X
VALLOW DAYBELL CASE

Chad Daybell looked for home for childfree couple, testimony reveals

UPDATED: APRIL 19, 2023 AT 7:34 PM
BY
Digital Content Producer

BOISE, Idaho — After emotional testimony from Lori Vallow Daybell’s only surviving son on Tuesday, court resumed Wednesday morning with more testimony from Det. Chuck Kunsaitis from the Rexburg Police Department.

Vallow Daybell is on trial in Ada County, Idaho, for the deaths of her two children, JJ Vallow, 7, and Tylee Ryan, 16. Authorities found the buried remains of the children in the backyard of Chad Daybell, Vallow Daybell’s husband, on June 9, 2020.

Vallow Daybell is also charged with conspiracy to commit the murder of Tammy Daybell, the late wife of her husband.

Kunsaitis concluded his testimony on Wednesday by describing his search through social media platforms. What he found led him to Julie Black at Quiet Dreams Realty in Hawaii. 

According to Kunsaitis, Chad Daybell emailed the realty office on Nov. 8, 2019, three days after he married Vallow Daybell. According to Kunsaitis, Chad Daybell asked Black about a home “for a clean couple, with no pets or children.”

Chad Daybell sent the email about two months after the last reported sightings of Tylee and JJ, and seven months before authorities found the remains of the children in shallow graves on Chad Daybell’s Rexburg, Idaho property.

Follow the money

A good portion of the testimony on Wednesday involved money, specifically, the results of following money’s electronic trail. For example, Kunsaitis determined that Tylee Ryan’s Venmo account was used to issue $100.00 to residents in Kim City, Missouri. Another $100 was issued to Colby Ryan, also from Missouri. 

But Tylee Ryan wasn’t in Missouri when the Venmo payments were made from her phone.  “We know that through our investigation that Tylee or JJ didn’t make that trip,” Kunsaitis told the court.

A forensic accountant and special agent with the FBI, Michael Douglass, provided a review of financial events involving Tylee Ryan and Lori Vallow Daybell, namely Venmo activity and social security payments received by Lori Vallow Daybell after the dates the children are believed to have been murdered.

Tylee began receiving social security payments after her father Joseph Ryan, died in April 2018. By July 24, 2019, Douglass said, those payments were no longer being sent to Tylee’s bank account. By August 28, 2019, Tylee’s social security payments were instead being deposited into Lori Vallow Daybell’s account.

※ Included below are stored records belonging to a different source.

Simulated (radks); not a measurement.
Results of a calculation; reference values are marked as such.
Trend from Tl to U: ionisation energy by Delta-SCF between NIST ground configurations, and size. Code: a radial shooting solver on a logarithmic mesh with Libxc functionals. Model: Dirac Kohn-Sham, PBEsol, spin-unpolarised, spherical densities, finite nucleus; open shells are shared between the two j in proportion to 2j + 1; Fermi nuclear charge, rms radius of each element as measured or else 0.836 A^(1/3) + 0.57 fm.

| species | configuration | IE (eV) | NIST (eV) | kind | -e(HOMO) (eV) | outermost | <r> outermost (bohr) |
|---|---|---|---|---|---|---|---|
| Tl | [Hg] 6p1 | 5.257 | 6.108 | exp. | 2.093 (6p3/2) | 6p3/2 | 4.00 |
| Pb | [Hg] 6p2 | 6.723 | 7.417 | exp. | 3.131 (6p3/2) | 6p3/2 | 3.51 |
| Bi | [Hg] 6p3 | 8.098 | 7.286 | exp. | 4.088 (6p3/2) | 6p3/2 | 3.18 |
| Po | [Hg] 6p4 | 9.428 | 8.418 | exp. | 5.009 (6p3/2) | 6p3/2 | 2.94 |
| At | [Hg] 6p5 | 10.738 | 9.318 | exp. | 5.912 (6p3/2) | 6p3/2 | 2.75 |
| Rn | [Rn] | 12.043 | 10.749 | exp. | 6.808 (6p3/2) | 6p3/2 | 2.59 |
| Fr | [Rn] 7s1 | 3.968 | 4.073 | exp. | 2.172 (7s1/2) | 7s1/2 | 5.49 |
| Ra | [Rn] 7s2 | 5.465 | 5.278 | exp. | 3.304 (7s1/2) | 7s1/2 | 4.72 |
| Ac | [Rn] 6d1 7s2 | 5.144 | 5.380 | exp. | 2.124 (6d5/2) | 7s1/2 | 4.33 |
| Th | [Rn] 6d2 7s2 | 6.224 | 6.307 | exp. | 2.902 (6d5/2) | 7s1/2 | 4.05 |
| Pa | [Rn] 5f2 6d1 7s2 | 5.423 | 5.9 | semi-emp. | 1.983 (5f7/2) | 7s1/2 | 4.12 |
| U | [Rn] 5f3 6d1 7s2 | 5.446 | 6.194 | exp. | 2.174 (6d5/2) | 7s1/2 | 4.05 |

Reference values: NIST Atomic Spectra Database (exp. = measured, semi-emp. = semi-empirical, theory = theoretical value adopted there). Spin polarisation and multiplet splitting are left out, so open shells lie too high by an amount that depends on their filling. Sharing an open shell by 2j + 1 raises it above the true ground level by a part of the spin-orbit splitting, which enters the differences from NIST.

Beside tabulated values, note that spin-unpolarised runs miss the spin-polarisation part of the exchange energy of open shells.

Douglass confirmed that payments were deposited into Lori Vallow Daybell’s accounts for “months” after the children died, presumably in late September 2019. 

“She didn’t have much of a reaction”

Detective Cassandra Yncaln was called to testify on Wednesday about Lori Vallow’s demeanor after the shooting death of her husband, Charles Vallow at the hands of her brother, Alex Cox in Chandler, Arizona.

“At the time that I initially saw her and while I was in front of the residence, she (Lori Vallow) appeared calm, very non-emotional, was kind of hanging out and seemed to be just having … general conversation, not really upset,” Yncaln told the court.

“At one point she was laughing.”

Ynclan was responsible for a follow-up conversation with Vallow at the police department that same morning. She reported Vallow’s behavior during that interview was “similar” to what she’d seen earlier at the scene of the shooting. She described Lori Vallow as calm and unemotional.

Upon cross-examination, when asked by defense attorney Jim Archibald whether there was a correct way to act when an estranged husband was shot, Ynclan said she didn’t know.

“It left an impression on me how unemotional she was.”

“It was my understanding that her belief system had changed”

The final witness called by the defense on Wednesday was April Raymond, a friend of Lori Vallow Daybell’s from Hawaii. Raymond described how the two met in 2016 (through their mutual membership in The Church of Jesus Christ of Latter-day Saints) and that their friendship grew to include activities outside of church meetings.

Raymond told the court she and Vallow Daybell maintained a relationship “to an extent” after Lori left Hawaii, with occasional visits, calls, and texts.

But she said in February 2019, she got an unexpected call from Vallow Daybell. The next day, Tylee and Vallow Daybell left the hotel to stay with Raymond.

That’s when, Raymond said, she learned Vallow was living in Arizona, that Lori believed Charles had an affair, and that as Vallow put it “Charles wasn’t Charles.” 

Instead of being Charles, Vallow told her friend that her estranged husband had died and become “a demon.” Raymond said that at a subsequent lunch with another friend, Melanie Gibb, that concept was reinforced. At the same lunch, the topics of the spiritual number 144,000 and the group ‘Ushering in Christ’ were also raised by Vallow and Gibb.

By 2019, Raymond said her friend Lori Vallow Daybell was talking about zombies and light and dark scales, and that Vallow believed she was a goddess.

(This is one in a series of reports outlining each day of the murder trial of Lori Vallow Daybell.)